One morning, I began to walk to work, walking through the sprinkling airs in delight, until the skies above me drenched me in its tears. An uncontrollable cry that seemed targeted at my persona. The amount of water that began to cover my clothing led me to run under the nearest sheltered bus stop. There, I contemplated between continuing the walk that had started as enjoyable or if it were better to wait 20 minutes for the next bus.
Once the skies suddenly calmed down, releasing little to no tears, I decided to continue my normal walk to work. Eventually, when I reached a curvy sidewalk, a car drives by a puddle and I became drenched by the tears I was trying to avoid. I was avoiding getting wet, but I was defeated. Defeated by the cries of something greater. Perhaps the dampness of my clothes were the imprints of the tears of others who have been harmed by ignorance. The words stated and written have now pecked at the gates that contained such pain. The tolerance has reached its limit as the wound increases.

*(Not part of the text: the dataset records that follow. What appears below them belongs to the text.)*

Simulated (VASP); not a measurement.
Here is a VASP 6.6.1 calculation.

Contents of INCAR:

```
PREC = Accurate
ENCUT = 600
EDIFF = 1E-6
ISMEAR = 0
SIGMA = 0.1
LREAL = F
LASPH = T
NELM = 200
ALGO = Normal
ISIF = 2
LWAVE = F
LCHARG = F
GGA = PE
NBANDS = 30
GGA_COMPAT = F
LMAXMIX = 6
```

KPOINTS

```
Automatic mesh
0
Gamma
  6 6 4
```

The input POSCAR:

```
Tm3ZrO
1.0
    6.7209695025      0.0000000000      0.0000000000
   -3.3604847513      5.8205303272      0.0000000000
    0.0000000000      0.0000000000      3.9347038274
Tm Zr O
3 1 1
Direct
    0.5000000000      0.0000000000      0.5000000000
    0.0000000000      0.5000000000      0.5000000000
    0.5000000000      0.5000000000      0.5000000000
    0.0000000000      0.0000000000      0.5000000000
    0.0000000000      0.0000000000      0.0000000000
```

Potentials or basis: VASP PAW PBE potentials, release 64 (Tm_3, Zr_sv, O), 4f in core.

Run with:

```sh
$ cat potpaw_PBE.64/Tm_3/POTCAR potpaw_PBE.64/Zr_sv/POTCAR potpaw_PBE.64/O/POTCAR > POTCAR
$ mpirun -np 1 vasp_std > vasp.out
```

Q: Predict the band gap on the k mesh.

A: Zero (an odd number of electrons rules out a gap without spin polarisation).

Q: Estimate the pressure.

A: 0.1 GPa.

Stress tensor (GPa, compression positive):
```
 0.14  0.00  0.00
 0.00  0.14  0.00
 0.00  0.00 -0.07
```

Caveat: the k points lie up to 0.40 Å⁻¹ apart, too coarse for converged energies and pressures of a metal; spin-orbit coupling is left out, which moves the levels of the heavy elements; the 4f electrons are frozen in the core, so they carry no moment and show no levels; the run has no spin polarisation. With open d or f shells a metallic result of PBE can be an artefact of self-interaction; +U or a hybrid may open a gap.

Through my writing, I find it easier to access my feelings and the hurt that I feel with the exposure of how the world interacts. I try to voice a critique or an idea for the hopes of awakening in consciousness or for change. I use metaphors and comparisons to get my point across. I speak as an able-bodied, USA-documented, male-identified individual's standpoint, thus creating harm toward other experiences I do not understand and will never comprehend. I do not know how it is to be a womxn-identified individual and have to live in fear how you will be treated because of the physical body you possess. I am not undocumented, so I cannot speak on behalf of the fear that exists in someone’s life because of not having a piece of paper to state you're human or the inability to access the right to see a family member in a different bordered land. I am not impacted by the inaccessibility this world exists on for people with disabilities.
I know that my comparisons and metaphors can only lengthen the misinformation and stereotypes that have not been dismantled. It is my responsibility to speak up, but it is my responsibility to not erase people because I have the capacity to voice myself freely in certain areas. I am not the experiencer so I am incapable of knowing all the rights that have been stolen.
I apologize for the harm I repeated with my actions in this cyclical world pattern. I know that I have a responsibility to simply listen to everyone fully. To let people heal through listening and help as they would like me to help. I have the ability to write and voice my own experiences. Writing has been a process for my healing and having others understand my past and current situations. I will continue to do that to create bridges for people with shared experiences as myself.
Only with fighting for my own rights will I be able to support others who it is my time to stand alongside.